Of course, sometimes an offence is just so serious, that jail is the only realistic option. The Sentencing Advisory Council noted that on p xxiv of the Suspended Sentences — Final Report — Part 2, writing:

It is important to retain a number of distinct sentencing orders to provide well-defined ‘rungs’ in the penal ladder, and to affirm that a sentence of immediate imprisonment is a sentence of last resort reserved for the most serious offences, and for offenders at high risk of reoffending.
As I understand it, the point of abolishing suspended sentences and replacing them partly with CCOs is in answer the mental gymnastics required by s 27(3) of the Sentencing Act 1991.

Section 27 provides for suspended sentences, but imposes this restriction on a sentencing court:

(3) A court must not impose a suspended sentence of imprisonment unless the sentence of imprisonment, if unsuspended, would be appropriate in the circumstances having regard to the provisions of this Act.
At first blush, it seems odd to hold that it’s appropriate to send an offender to jail after considering and rejecting every other option in the sentencing hierarchy, as required by sub-ss 5(3) and (4), and then turn to s 27(1A) and conclude that it’s not appropriate to send the offender to jail. Whatever your thoughts about that apparent tension and if it can be resolved, the current Government seems to have decided to do away with it entirely.

I guess it will take a while for the sentencing jurisprudence to fully incorporate all these changes and reach a settled view. I haven’t yet heard of CCOs being imposed for years — certainly not beyond the old three-year upper limit available in the County and Supreme Courts for the previous community based orders (CBOs). But no doubt there will be cases where lengthy CCOs will be appropriate.
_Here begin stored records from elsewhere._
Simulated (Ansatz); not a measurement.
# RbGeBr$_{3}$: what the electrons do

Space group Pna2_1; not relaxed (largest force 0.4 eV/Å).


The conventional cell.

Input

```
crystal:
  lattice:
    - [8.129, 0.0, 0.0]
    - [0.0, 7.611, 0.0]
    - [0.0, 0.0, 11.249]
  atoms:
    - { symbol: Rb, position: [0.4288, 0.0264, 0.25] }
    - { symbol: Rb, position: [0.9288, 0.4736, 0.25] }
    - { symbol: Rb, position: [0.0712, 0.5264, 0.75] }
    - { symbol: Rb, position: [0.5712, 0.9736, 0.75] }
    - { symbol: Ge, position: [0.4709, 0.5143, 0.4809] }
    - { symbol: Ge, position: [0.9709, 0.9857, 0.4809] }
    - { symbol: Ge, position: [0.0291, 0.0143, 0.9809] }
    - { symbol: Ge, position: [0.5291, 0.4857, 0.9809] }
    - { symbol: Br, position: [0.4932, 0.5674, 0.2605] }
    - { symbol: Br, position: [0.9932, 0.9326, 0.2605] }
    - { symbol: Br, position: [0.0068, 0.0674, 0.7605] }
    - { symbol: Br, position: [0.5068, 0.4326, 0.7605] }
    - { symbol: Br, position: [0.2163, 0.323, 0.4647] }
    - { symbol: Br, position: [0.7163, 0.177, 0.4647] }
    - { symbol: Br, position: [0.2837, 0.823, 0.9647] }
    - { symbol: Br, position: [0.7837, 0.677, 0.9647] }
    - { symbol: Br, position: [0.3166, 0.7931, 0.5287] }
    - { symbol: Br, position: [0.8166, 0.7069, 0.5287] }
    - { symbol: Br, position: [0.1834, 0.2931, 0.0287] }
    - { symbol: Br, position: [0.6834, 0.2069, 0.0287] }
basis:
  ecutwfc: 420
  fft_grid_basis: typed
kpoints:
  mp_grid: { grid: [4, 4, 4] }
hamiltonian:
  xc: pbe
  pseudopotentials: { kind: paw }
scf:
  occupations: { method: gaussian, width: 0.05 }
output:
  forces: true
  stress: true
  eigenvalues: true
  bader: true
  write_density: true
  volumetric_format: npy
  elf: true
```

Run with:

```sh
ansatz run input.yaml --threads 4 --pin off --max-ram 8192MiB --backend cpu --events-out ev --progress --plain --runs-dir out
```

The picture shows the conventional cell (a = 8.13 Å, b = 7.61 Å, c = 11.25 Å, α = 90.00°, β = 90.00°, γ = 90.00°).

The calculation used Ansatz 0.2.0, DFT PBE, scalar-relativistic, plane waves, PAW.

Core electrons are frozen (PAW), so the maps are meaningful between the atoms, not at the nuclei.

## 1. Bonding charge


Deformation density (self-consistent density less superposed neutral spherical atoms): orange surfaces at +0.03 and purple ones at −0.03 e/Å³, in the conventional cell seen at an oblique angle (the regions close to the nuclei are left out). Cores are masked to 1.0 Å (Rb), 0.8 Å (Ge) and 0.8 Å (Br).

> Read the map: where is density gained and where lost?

I think of the result as being that if an offender does not go out the back door of the courthouse after sentencing and instead remains in the community, then there will be some intrusive interference in their life on a regular basis, so that they will feel the sting of the penalty on a day-to-day basis while they metaphorically break bluestone. In some cases, that’s probably a far more onerous sentence than a suspended sentence ever was.

And, with effect from 1 May 2013, section 48JA of the Sentencing Act 1991 commenced operation (introduced by the Sentencing Amendment (Community Correction Reform) Act 2011 s 58 and amended before its commencement by Courts and Sentencing Legislation Amendment Act 2012 s 71).
This provision permits a sentencing court to impose a bond condition on a CCO, where the offender has to stump up some cold hard cash as a measure of their sincerity about complying with the order. The court can specify some or all of that money that the offender will forfeit to consolidated revenue in the event they don’t comply with the order.